After a quick drive through Bay View Michigan where we discovered beautiful Victorian houses, we learned this community was part of the Chautauqua movement from the late 1800’s. Although the movement slowly died out in the 1920’s this community has remained active from its founding in 1875.
Always interested in our country’s history I have done some research since coming home on the Chautauqua movement.
I found the word is an Iroquois word and means ““a bag tied in the middle” or “two moccasins tied together.” This name apparently was given to the movement because the first such meeting took place near Chautauqua Lake in New York where the word described the shape of the lake.
Started by John Heyl Vincent and Lewis Miller in a Methodist camp meeting site, it was used as a summer school for Sunday School teachers. Although it started in this religious setting, it was more than just religious teaching.
It quickly spread throughout the country and attracted families to enjoy educators, preachers, musicians, orchestras while also enjoying camping and other outdoor summer activities.
Politicians also enjoyed speaking at these gatherings. The large crowds that attended these summer programs gave them a way to get their message out (before the days of television, Facebook and cable news). One of the most famous of those politicians was William Jennings Bryan. A Democrat who ran for president three times, Bryan was very adamant about the importance of making education available to all. He found the Chautauqua Movement an excellent way to make educational, religious and cultural programs open to all.

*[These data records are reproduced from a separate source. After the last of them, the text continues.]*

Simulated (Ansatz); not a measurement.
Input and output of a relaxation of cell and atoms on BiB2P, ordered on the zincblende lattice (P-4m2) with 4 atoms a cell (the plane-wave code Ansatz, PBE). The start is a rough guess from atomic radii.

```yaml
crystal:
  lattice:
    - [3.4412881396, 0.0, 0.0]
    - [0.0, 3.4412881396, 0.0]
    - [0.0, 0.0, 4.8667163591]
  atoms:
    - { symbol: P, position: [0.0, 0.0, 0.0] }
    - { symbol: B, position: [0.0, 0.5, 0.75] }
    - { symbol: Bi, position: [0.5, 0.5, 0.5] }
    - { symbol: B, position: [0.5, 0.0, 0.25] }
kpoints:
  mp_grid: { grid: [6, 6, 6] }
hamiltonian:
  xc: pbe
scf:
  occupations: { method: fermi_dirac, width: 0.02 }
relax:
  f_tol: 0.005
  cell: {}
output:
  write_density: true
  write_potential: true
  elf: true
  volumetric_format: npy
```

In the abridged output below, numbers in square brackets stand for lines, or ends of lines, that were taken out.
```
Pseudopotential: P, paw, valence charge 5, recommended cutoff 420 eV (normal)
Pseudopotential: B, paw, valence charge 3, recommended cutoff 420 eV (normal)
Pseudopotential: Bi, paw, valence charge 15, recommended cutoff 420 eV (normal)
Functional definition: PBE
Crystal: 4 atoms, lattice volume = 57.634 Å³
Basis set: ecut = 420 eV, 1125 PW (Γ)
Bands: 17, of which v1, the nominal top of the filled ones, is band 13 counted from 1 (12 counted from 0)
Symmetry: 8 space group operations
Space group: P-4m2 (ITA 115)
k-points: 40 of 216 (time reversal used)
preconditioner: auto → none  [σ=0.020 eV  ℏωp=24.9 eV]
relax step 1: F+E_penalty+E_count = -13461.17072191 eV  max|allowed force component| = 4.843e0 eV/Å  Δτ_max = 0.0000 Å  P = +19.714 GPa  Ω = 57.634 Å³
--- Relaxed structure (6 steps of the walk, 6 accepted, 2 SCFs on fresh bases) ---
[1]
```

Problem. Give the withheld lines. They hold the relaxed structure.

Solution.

Theodore Roosevelt called it “the most American thing in America.”
The movement began to die out as television and other modern entertainment venues grew in popularity. However, today it is experiencing a come back. The idea of lifelong learning has gained importance again and the desire for cultural experiences is returning. There are existing Chautauqua communities throughout the USA.
The original Chautauqua is now a 750-acre education center in New York State. During the nine-week summer season at the Chautauqua Institution, over 7,500 persons enjoy the all the programs which include the four pillars of the movement: religion, recreation, arts and education. Courses are offered in art, dance, theater, writing among many other psecial interests.
The one we found in Bay View is definitely one I want to visit next summer. In addition to the beautiful homes and the programs they are offering, I look forward to enjoying the sunsets on beautiful Little Traverse Bay just across the street.
If you do not live near Michigan, check the map to find one of the many Chautauqua facilities and check it out.